This project is inspired by Komadu project
Who, When and how data was created, with as many context information as needed. And this is currently the kind of (simple for now) visualization Spuristo can provide:
Start two Docker containers: RabbitMQ and ArangoDB
docker run -d --hostname localhost --name rabbit -p 8880:15672 -p 5672:5672 -p 5671:5671 -p 4369:4369 -p 25672:25672 -e RABBITMQ_DEFAULT_USER=admin -e RABBITMQ_DEFAULT_PASS=admin rabbitmq:3-management
docker run -e ARANGO_ROOT_PASSWORD=root -p 8529:8529 -d -v /Users/dmartin/arangodata:/var/lib/arangodb3 arangodb
Then start the (Spring Boot) application:
mvn spring-boot:run
You are ready to go.
You can publish data in RabbitMQ queues and look at the relations between entities with this URL:
http://localhost:6789/path?key=YourEntityKeyHere
3 types of data for now:
- Entity
- Activity
- Agent
They all extend in a way or another a common type, called Thing (for now, not found something more clear to describe this ... thing :) ).
And one 'edge':
- Relation
An Entity:
{
"entity": {
"key": "entity1",
"clazz": "entity",
"attributes": [
{
"name": "role",
"value": {
"abc": "ABC",
"def": "DEF",
"ghi": "GHI",
"klm": "KLM"
}
},
{
"name": "label",
"value": {
"_default": "attribute1"
}
},
{
"name": "location",
"value": {
"_default": "attribute2"
}
},
{
"name": "value",
"value": {
"_default": "attribute3"
}
}
]
}
}
An Agent:
{
"agent": {
"key": "agent1",
"clazz": "agent",
"attributes": [
{
"name": "role",
"value": {
"abc": "ABC",
"def": "DEF",
"ghi": "GHI",
"klm": "KLM"
}
},
{
"name": "label",
"value": {
"_default": "attribute1"
}
},
{
"name": "other",
"value": {
"_default": "attribute2"
}
}
]
}
}
An Activity:
{
"activity": {
"key": "activity1",
"clazz": "activity",
"attributes": [
{
"name": "role",
"value": {
"abc": "ABC",
"def": "DEF",
"ghi": "GHI",
"klm": "KLM"
}
},
{
"name": "label",
"value": {
"_default": "attribute1"
}
},
{
"name": "other",
"value": {
"_default": "attribute2"
}
}
]
}
}
They are just the same, except a property (clazz, which is set automatically when the Java object is created since it's based on the class used).
A Relation:
{
"relation": {
"key": null,
"clazz": "relation",
"attributes": null,
"from": {
"entity": {
"key": "entity1",
"clazz": "entity",
"attributes": [
{
"name": "role",
"value": {
"abc": "ABC",
"def": "DEF",
"ghi": "GHI",
"klm": "KLM"
}
},
{
"name": "label",
"value": {
"_default": "attribute1"
}
},
{
"name": "location",
"value": {
"_default": "attribute2"
}
},
{
"name": "value",
"value": {
"_default": "attribute3"
}
}
]
}
},
"to": {
"agent": {
"key": "agent1",
"clazz": "agent",
"attributes": [
{
"name": "role",
"value": {
"abc": "ABC",
"def": "DEF",
"ghi": "GHI",
"klm": "KLM"
}
},
{
"name": "label",
"value": {
"_default": "attribute1"
}
},
{
"name": "other",
"value": {
"_default": "attribute2"
}
}
]
}
},
"type": "wasGeneratedBy"
}
}
A Relation contains full Thing objects in its "from" and "to" properties. You can create all 3 objects (Relation, From Thing and To Thing) when sending only the Relation. I'm sure it's not efficient the way it is currently coded, but as it's not my top priority right now, it doesn't matter, especially if transparently told ;-) A relation can also have its own set of attributes, why not after all?

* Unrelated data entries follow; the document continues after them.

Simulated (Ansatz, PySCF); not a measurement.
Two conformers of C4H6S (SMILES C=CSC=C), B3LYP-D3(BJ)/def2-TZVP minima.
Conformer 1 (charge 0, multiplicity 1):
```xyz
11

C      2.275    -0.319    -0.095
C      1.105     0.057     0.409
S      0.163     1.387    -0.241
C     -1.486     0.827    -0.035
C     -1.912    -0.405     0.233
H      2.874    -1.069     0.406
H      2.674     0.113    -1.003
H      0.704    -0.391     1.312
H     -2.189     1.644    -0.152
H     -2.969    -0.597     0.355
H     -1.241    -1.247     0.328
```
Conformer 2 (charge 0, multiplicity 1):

For all the objects, the "key" MUST be unique in the category of each object (Two entities CAN'T have the same 'thing1' key, but an Activity and an Agent CAN have a key equals to "thing1").
Some use cases:
Describe a model training
-
identify the data sets used
- main data set and derived data sets (training, test...) At least a macro description : id of the data set (file path, other ?) and a description At most, the exact set described as a collection of entities
-
identify the set of parameters used An entity describing the set, with the use of parameters could be enough
-
identify the algorithm used should be an attribute of the model ?
-
identify the actions (data cleansing, fixing...), the intermediates entities and when the actions occur Can this be described as a plan?
-
identify the agent running the action
-
identify the output (model version)
Describe a prediction, on behalf of a user, based on a specific version of a model and a set of data
- identify the action and the time of the action
- identity who is the user and the role he is playing in the action
- identify the model version used and the generic model it is linked to
- identify the data provided in order to have a prediction
- identify the result
Expected methods:
-
being able to create an entity with the minimum set of optional attributes
-
being able to add relations between entities (derived, revision)
-
being able to create an activity with the minimum set of optional attributes
-
being able to add relations between activities (derived, revision)
-
being able to create an agent with the minimum set of optional attributes
-
being able to add relations between entities (derived, revision)